It’s hard to know what Bugg wanted this album to be.Label: Virgin EMI
Released: June 17th 2016
Across his first two albums, Jake Bugg was the sole writer on only seven out of twenty-six tracks. It’s all too easy to take that and burn it as fuel for criticism, but it’s arguably harsh to direct it all exclusively at the artist when they’ve been so heavily assisted in the songwriting department. This time around, he’s penned the entire LP himself. Now he’s fully exposed.
As much as second LP ‘Shangri La’ was a flat-falling rushed release, it had at least some identity. ‘On My One’ – that’s a variation of “On my own” used in Bugg’s hometown Nottingham, FYI – displays little semblance of one, awkwardly stumbling from one pseudo-form of a genre to another.

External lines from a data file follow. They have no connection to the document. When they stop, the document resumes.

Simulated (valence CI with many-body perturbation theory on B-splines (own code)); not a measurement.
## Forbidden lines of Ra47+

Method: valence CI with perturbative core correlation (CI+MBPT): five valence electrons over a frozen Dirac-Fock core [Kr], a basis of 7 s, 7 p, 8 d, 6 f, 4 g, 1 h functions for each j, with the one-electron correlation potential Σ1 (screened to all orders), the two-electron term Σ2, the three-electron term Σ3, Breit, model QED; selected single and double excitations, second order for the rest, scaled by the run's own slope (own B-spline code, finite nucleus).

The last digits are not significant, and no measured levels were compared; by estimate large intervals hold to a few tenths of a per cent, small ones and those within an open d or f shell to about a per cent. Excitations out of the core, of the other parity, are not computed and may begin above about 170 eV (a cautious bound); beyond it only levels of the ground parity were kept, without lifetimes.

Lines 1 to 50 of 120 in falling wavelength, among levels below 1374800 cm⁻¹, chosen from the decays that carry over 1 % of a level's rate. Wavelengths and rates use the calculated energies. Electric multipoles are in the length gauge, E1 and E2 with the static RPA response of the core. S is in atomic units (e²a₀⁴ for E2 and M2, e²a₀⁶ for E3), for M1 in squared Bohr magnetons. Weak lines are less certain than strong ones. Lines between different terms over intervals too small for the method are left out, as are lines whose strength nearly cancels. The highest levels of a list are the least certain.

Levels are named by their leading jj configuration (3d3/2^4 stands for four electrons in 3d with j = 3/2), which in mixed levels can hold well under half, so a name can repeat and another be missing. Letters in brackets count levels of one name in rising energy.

It’s hard to know what Bugg wanted this album to be – or perhaps he was going for disjointed mishmash all along. He dabbles unconvincingly in country (‘Livin’ Up Country’), blues (‘Hold On You’) and, in what proves to be a big mistake, rap. “This ain’t no rhyme / This ain’t no rhyme / This ain’t no rhyme / This ain’t no rhyme,” he insists like a broken record on – wait for it – ‘Ain’t No Rhyme’. As for ‘Gimme The Love’, we’ve all heard the Red Hot Chili Peppers’ ‘Can’t Stop’, haven’t we? Enough said then.
Does ‘On My One’ hold much musical value? No. Comedy value? Yes, to be fair. There’s plenty of it to be found in its lyrics, not least on the title track. “I’m just a poor boy from Nottingham / I had my dreams, but in this world they’re gone, they’re gone,” begins Bugg amidst the album opener’s contrived aura of doom and gloom. The worst part is he sounds like he means what he’s saying sincerely.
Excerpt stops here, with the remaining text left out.